You are a professional robber planning to rob houses along a street. Each house has a certain amount of money stashed. All houses at this place are arranged in a circle. That means the first house is the neighbor of the last one. Meanwhile, adjacent houses have a security system connected, and it will automatically contact the police if two adjacent houses were broken into on the same night.
Given an integer array nums representing the amount of money of each house, return the maximum amount of money you can rob tonight without alerting the police.
Example 1:
Input: nums = [2,3,2]
Output: 3
Explanation: You cannot rob house 1 (money = 2) and then rob house 3 (money = 2), because they are adjacent houses.
Example 2:
Input: nums = [1,2,3,1]
Output: 4
Explanation: Rob house 1 (money = 1) and then rob house 3 (money = 3).

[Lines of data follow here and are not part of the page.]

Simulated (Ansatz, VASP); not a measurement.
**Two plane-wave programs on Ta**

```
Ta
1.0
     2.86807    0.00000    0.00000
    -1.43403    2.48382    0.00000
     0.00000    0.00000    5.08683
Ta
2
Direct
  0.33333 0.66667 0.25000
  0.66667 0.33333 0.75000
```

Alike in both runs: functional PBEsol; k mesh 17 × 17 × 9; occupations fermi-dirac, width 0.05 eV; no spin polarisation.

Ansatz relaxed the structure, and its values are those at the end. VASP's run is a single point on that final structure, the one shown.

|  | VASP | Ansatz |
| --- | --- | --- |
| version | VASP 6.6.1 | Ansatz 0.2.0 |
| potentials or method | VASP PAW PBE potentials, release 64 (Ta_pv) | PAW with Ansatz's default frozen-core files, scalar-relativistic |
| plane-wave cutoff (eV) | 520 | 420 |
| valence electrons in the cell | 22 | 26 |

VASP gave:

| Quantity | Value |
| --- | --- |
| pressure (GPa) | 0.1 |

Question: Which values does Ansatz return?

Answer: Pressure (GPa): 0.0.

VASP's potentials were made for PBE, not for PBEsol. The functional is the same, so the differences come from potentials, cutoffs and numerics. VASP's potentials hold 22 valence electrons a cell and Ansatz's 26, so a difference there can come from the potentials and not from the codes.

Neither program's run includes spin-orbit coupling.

Total amount you can rob = 1 + 3 = 4.
Example 3:
Input: nums = [1,2,3]
Output: 3
Constraints:
1 <= nums.length <= 100
0 <= nums[i] <= 1000
Solutions
Solution 1: Dynamic Programming
The circular arrangement means that at most one of the first and last houses can be chosen for theft, so this circular arrangement problem can be reduced to two single-row house problems.
The time complexity is $O(n)$, where $n$ is the length of the array. The space complexity is $O(1)$.